Introduction. Scour at bridge piers is a relevant hazard to bridges, as it causes an important
proportion of the bridge collapses worldwide. The mechanisms causing scour have been
extensively studied in the past, but are still not fully understood and important knowledge gaps
are detected. In particular, scour at bridge piers in supercritical flows remain nearly unexplored,
even when it represents the case of bridges in mountain rivers and streams. For the same specific
energy and flow rate, supercritical flows (Froude number Fr > 1) has much higher velocities and
shallower depths than subcritical flows (Fr < 1). Therefore, intuitively, it is expected that local
scour around bridge piers will be greater in supercritical flows. However, the evidence, although
not systematic, indicates that bridges with piers in supercritical flows do not have a higher
collapse rate than bridges in subcritical flows, and measurements of scour at piers in supercritical
flows show similar magnitudes as those in subcritical flows.
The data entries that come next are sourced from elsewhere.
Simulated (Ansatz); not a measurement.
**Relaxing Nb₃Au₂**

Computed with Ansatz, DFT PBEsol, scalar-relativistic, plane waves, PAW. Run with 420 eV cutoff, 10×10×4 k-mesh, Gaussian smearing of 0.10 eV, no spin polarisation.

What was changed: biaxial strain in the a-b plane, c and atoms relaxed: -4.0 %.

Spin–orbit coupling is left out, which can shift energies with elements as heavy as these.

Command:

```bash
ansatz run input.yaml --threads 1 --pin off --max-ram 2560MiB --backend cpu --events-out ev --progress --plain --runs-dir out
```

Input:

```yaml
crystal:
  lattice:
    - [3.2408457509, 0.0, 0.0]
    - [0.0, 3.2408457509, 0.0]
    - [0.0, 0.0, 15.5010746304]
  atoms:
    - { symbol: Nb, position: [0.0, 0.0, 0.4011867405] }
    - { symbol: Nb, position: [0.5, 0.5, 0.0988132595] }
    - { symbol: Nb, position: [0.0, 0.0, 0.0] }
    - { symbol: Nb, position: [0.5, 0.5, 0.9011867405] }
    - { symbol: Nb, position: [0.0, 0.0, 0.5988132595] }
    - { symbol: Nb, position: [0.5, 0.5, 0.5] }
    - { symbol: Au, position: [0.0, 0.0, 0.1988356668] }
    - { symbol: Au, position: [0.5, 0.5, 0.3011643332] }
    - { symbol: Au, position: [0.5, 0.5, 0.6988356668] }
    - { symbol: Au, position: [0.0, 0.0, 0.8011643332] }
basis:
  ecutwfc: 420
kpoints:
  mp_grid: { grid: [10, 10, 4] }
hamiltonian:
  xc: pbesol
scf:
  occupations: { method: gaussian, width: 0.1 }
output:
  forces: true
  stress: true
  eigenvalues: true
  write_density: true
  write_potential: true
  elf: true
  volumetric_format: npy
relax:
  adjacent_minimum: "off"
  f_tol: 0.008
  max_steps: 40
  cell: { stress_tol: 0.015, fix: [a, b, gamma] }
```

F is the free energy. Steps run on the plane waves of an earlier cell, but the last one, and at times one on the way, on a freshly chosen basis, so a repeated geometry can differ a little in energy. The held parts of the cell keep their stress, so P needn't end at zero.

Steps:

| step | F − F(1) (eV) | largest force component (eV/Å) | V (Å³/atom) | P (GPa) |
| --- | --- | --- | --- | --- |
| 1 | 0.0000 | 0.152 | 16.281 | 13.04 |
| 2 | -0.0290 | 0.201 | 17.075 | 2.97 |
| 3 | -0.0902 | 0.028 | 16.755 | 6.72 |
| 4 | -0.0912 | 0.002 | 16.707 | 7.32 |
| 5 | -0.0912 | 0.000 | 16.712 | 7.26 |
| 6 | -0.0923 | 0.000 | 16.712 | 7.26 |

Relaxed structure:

Methods. The analysis of the flow around bridge piers in supercritical flows is presented for the
two known flow patterns, namely: detached hydraulic jump and wall jet like bow wave. The
analysis of scour is presented for a bridge over the Rucúe river, where first scour measurements
during floods with supercritical flow were performed.
Flow field at piers in supercritical flow. The flow field around a pier in supercritical flow was
performed on the basis of numerical simulations obtained by solving the Reynolds equations
with an SST turbulence closure, using OpenFoam software. The free surface was simulated with
the Volume of Fluid, VoF model. Flow visualization was done with the software ParaView.
Field measurements of scour during floods. Scour caused by supercritical flow was measured
after 3 floods during the year 2023 around a pier of the Rucúe bridge in Chile. The flow was
permanently measured during the year 2023 by means of a fluviometric station, the topo
bathymetry of the section was carried out, as well as a characterization of the bed sediments that
correspond to coarse gravel and boulders.
Results. The simulations of the flow around a pier show that the turbulent kinetic energy and
Reynolds stresses over the bed reach similar magnitudes to the case of subcritical flow, but the
size of the horseshoe vortex decreases with Froude number and the ratio of depth versus pier width.
This at least, does not contradict the idea that in the supercritical regime scour is not substantially
greater than that in the subcritical regime. The field measurements that could be made confirm that
the scour formulas are on the safe side, giving slightly higher estimates than what is observed in
real cases.